Promoting equity and opportunity

Equity and opportunity have always been a key focus of City Connects. And over the years, we’ve learned more about how to increase equity and opportunity and how policymakers can promote these resources in their school districts, ensuring that all students have the resources they need to succeed. 

“Our goal at the outset of City Connects was to address the inequities that we saw in schools,” Mary Walsh says, recalling the educational environment in the 1990s. Walsh is the founder and executive director of City Connects.

“It wasn’t intentional inequity,” Walsh adds, “but in some schools, student support staff spent 90 percent of their time working with students who had the most noticeable, most serious difficulties. At best that meant helping 10 to 15 percent of kids.”

We’ve seen how important opportunities are for students in City Connects schools. Our coordinators refer students to summer camps or music lessons or even summer school, and those students grow academically and personally. 

There’s also evolving evidence that opportunities can lead to equity. In a cohort study that has followed children for 26 years, Boston College’s Professor Eric Dearing, found that increasing students’ opportunities closed achievement gaps, which helps create more equity. Dearing is a professor of Applied Developmental Psychology in Boston College’s Lynch School of Education and Human Development as well as the Executive Director of the Mary E. Walsh Center for Thriving Children, home to City Connects. 

“The number of opportunities children have almost entirely explains why those born into low income families graduate at lower rates and have lower levels of income in their mid 20s,” Dearing notes. “In fact, the number of opportunities is a stronger predictor of college graduation and high school graduation than poverty is,” Dearing explained last year. 

“The strongest predictor of educational attainment that we have in our models is opportunities. It’s not how much money your parents have. It’s not how highly educated your parents are,” Dearing adds.

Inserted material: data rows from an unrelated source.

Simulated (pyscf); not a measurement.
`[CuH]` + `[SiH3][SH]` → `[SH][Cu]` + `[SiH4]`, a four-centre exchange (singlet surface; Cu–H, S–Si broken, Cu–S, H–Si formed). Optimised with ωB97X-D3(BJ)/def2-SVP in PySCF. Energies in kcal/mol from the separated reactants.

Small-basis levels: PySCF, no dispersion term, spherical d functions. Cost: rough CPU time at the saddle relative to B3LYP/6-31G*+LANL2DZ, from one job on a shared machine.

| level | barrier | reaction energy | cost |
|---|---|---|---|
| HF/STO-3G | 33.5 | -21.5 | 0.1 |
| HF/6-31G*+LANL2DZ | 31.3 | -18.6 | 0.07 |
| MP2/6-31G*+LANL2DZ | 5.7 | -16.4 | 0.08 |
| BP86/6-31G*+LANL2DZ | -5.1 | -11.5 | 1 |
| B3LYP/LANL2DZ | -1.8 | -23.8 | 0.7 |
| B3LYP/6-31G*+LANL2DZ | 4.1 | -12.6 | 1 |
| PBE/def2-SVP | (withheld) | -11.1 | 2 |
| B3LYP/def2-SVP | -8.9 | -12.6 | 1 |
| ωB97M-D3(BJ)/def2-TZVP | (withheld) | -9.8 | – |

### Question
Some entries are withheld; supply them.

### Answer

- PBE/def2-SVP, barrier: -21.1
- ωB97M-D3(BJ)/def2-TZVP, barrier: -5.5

“Even more eye-opening is that each opportunity mattered more for the poorest kids. So going from six to seven opportunities for a high income child does not matter nearly as much as going from one to two opportunities for a low income child.”

City Connects’ model of providing integrated student support weaves this kind of equity into the fabric of schools by having Coordinators conduct whole class reviews, meeting with teachers every fall to explore the needs and strengths of every student. This means every student is seen. And every student is connected to a rich set of services and opportunities.

The role of opportunity is also highlighted in the National Guidelines for Integrated Student Support, which were co-created by a national working group of experts who drew on best practices.

As the National Guidelines explain, integrated student support programs “weave relationships and resources into a network of support and opportunity around each student.”

The importance of equity and opportunity are also prominently featured in the Integrated Student Support State Policy Toolkit, a guide for policymakers who want to create or expand integrated student support programs. The toolkit was published by the Mary E. Walsh Center for Thriving Children, City Connects, and Communities in Schools.

Among its recommendations, the Toolkit says that state policymakers should direct state education agencies “to provide guidance and support for the implementation of integrated student support that is consistent with the best practices” of the National Guidelines for Integrated Student Support

In Massachusetts, for example, the Department of Elementary and Secondary Education “is providing a school and district learning network named the Systemic Student Support (S3) Academy,” where participating educators build on their existing student support programs to create holistic, culturally aware reviews of students that “place equity at the center of student support practices.” This is a systematic way for educators to think about strengthening the opportunities that their schools offer students. 

Joan Wasser Gish, the Director of Systemic Impact at the Center for Thriving Children, sums up this commitment explaining that City Connects and other evidence-based, integrated student support programs are “one way of putting equity of opportunity in action.”

“We can transform the resources and assets in schools and in communities into a powerful engine of opportunity to lift students over known barriers to learning, over broken systems that have held back talent and potential for generations, and we can provide meaningful opportunity to our next generation.”